For many of us, thinking about climate change is a little bit like contemplating infinity. It’s abstract. We know it’s there—at least those of us who believe the scientists who have been studying the subject for decades—but we’re not really sure what it looks like, or how it’s going to effect our planet. Of course, that just changed a little bit for millions of Americans who live on the East Coast, and who were under water, thanks to the flooding and power outtages brought on by Hurricane Sandy.

But is it fair to make a connection between the two?

“People often ask if a particular event was due to climate change but that’s the wrong question,” says director Jeff Orlowski, whose Chasing Ice, about environmental photographer James Balog’s quest to document the melting of our ice caps through time lapse photography, opens this weekend. “It’s like asking if a specific home run hit by a baseball player on steroids was due to the steroids. But, yes, there is a direct link.”

You need no further proof than the images of Sandy’s devastation, but you still have to check out Chasing Ice, a documentary that had a deep impact on me, making climate change a visceral, unforgettable event that isn’t veiled in an intellectualized fog.

Orlowski thinks of Chasing Ice as the story of Balog, whose images of ice are chilling and breath taking. I wasn’t so moved by his personal narrative, but I didn’t need to be; the dying ice is all the story I need. Chasing Ice is structured a little bit like Oscar-winner The Cove, which is to say, as an eco adventure. It follows Balog’s crazy mission to capture the images while his motley crew and concerned family follow along and worry about his well-being.

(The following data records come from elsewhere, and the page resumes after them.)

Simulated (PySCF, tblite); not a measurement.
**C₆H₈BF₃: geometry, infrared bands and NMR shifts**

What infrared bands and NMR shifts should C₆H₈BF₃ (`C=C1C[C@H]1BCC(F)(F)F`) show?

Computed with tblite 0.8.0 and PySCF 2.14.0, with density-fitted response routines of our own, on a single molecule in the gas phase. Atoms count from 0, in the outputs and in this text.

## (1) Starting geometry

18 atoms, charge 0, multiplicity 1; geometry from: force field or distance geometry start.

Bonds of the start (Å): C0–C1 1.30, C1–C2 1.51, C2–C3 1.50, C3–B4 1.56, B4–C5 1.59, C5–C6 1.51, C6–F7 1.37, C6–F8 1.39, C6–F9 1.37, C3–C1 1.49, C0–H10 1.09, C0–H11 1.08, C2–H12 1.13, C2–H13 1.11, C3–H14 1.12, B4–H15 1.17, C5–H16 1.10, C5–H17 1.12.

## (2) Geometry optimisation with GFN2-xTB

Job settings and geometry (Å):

That was a good way to frame the narrative, but I was more impressed by Balog’s photography and the real money shot for me was the work of Orlowski, who captures Balog’s team as it records a cataclysmic churning of ice, the size of whole swaths of lower Manhattan. The incredible cinematography and the bone-crushing sounds of crashing ice make the film feel like eco-sci fi fable.

It’s an incredible coincidence that Orlowski used a computer model of Manhattan to demonstrate the vast size the ice chunks that are melting, because it now eerily echoes the recent images of water washing through New York City’s downtown streets.

It’s disturbing — as it should be. News of a five fold increase of natural disasters in North America in the last 30 years, as Orlowski relays, should freak us out.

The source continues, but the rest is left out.